Also: Eleven More Ranches to Know About

I was one of those horse-crazy girls, the kind who longed for a pony of her own and who collected those plastic lifelike models of foals and mares, colts and stallions. By 12 I had read all the books: My Friend Flicka, Black Beauty, National Velvet, Misty of Chincoteague. During the summers, when I wasn't begging my parents for more riding lessons, I campaigned for us all to go to a ranch. No one else was even slightly willing. As for my pet of choice, my parents explained many times that (a) we couldn't afford a horse, and (b) even if we could, we couldn't pay for a barn, fenced pasture, and the monthly restaurant bills for said animal. Perhaps by way of compensation, I was allowed to have a raccoon, a goat, sheepdogs, cats, and even a monkey. All these years later, the animal obsession continues: my current menagerie consists of two deranged hairless Chinese Crested dogs and four ferrets that live in their own room, the ferretorium. And though I no longer do much riding, my dream vacation still revolves around a ranch.

Naturally my daughter, Willow, five, has no interest whatsoever in horses. Neither does my husband, Tim. He's a golfer. But that didn't stop me from booking us a week in July at a classic Wyoming dude ranch, one that, unlike most, allows even five-year-olds to ride. Tim pointed out that he'd be just back from a long business trip then, so I let him off the hook for this initial expedition. Instead I tried to persuade my mother to join us, but she, having taken over the care of one of my dogs, pleaded pet duty. So I recruited my friend Ellen, a single mother, and her five-year-old son, Obie.
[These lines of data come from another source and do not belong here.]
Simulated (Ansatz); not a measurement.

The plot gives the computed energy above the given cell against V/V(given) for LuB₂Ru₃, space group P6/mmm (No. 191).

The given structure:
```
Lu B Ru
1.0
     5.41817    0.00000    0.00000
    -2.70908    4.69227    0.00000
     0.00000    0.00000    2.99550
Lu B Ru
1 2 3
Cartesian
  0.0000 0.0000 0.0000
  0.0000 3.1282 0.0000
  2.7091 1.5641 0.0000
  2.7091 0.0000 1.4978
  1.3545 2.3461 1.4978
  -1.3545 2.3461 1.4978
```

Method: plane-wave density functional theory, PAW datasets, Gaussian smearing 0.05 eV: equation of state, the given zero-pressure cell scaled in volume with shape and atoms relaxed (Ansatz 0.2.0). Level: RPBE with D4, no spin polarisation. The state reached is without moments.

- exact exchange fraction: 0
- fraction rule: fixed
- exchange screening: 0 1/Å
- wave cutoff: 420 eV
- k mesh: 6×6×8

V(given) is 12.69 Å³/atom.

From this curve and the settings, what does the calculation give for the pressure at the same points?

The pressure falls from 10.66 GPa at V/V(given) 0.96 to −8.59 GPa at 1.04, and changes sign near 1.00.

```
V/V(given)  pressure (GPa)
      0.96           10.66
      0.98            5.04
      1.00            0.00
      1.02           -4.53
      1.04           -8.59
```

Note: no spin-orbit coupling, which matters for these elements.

We live in the same Brooklyn apartment building, one floor apart, and Willow and Obie are best buddies. Ellen is the director of an art gallery; she is not exactly your rough-and-ready sort. She's more the "let's go get a manicure and pedicure and then splurge on a weekend in Paris" type. Last summer, she and Obie and friends rented a castle in Portugal, the appeal of which was largely its retinue of servants.

"By the way, Ellen," I remind her, shortly before our departure, "you'll need cowboy boots."

"I'm not buying cowboy boots!" she says. "I have those old Prada boots from last winter. I'll just wear them and if they get ruined, I'll toss them out."

I don't dare ask if the boots have stiletto heels.